Horizontal vs. vertical scaling

When we talk about scaling a server, we often refer to two things:

  1. Scaling up (vertical scaling)
  2. Scaling horizontally

Scaling up means adding more compute resources to your server. If your server had 16 GM RAM, scaling up by 16 GB would increase it to 32 GB.

Scaling horizontally means adding more servers to your environment. If you initially worked with 16 GB RAM servers and would like to get to 64, you could add three more 16 GB servers.

Which to choose and when?

Vertical scaling

Choose vertical scaling if your load increases or is expected to increase by a fixed/fairly-constant amount.

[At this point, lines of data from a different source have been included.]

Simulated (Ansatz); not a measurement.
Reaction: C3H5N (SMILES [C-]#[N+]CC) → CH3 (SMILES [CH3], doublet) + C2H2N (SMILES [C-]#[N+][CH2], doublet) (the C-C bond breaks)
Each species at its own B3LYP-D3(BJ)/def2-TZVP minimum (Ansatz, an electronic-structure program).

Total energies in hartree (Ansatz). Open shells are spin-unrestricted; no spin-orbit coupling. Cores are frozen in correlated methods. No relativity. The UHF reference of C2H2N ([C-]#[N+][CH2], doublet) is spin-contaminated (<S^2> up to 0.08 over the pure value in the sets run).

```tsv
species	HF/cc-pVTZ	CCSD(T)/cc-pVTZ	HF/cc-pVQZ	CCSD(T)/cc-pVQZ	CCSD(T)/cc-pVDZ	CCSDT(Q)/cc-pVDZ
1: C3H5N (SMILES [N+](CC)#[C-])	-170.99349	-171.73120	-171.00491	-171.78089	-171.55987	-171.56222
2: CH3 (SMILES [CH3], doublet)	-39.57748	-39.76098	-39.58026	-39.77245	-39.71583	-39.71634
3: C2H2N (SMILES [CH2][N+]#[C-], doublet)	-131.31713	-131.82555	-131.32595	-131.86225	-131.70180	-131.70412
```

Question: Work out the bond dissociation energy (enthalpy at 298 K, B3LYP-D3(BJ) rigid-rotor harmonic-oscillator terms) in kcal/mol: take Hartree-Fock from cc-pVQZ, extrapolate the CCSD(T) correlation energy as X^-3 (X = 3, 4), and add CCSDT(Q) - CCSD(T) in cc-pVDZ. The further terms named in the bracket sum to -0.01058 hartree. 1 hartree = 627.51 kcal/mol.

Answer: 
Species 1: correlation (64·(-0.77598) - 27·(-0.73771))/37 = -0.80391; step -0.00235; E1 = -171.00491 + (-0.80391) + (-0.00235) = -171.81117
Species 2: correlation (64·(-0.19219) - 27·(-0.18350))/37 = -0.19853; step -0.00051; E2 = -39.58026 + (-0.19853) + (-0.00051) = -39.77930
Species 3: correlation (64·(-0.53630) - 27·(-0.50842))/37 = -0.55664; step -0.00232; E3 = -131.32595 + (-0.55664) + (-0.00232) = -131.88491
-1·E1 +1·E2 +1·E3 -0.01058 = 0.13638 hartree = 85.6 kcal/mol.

Due to limitations on hardware upgrades, there are limits to how much computing power can be added to one machine. So, vertical scaling isn’t always possible – that’s where horizontal comes in.

Horizontal scaling

Horizontal scaling offers you the opportunity to add unlimited power to your server stack if resources are unlimited. Use horizontal scaling if your app needs more uptime guarantee or the load it receives exponentially increases or is expected to increase.

Not handling scaling yourself

If you don’t want to handle scaling, your best option is a serverless function.

Serverless functions abstract scaling so that you can only focus on your app. The best feature of serverless functions is that you only pay for what you use.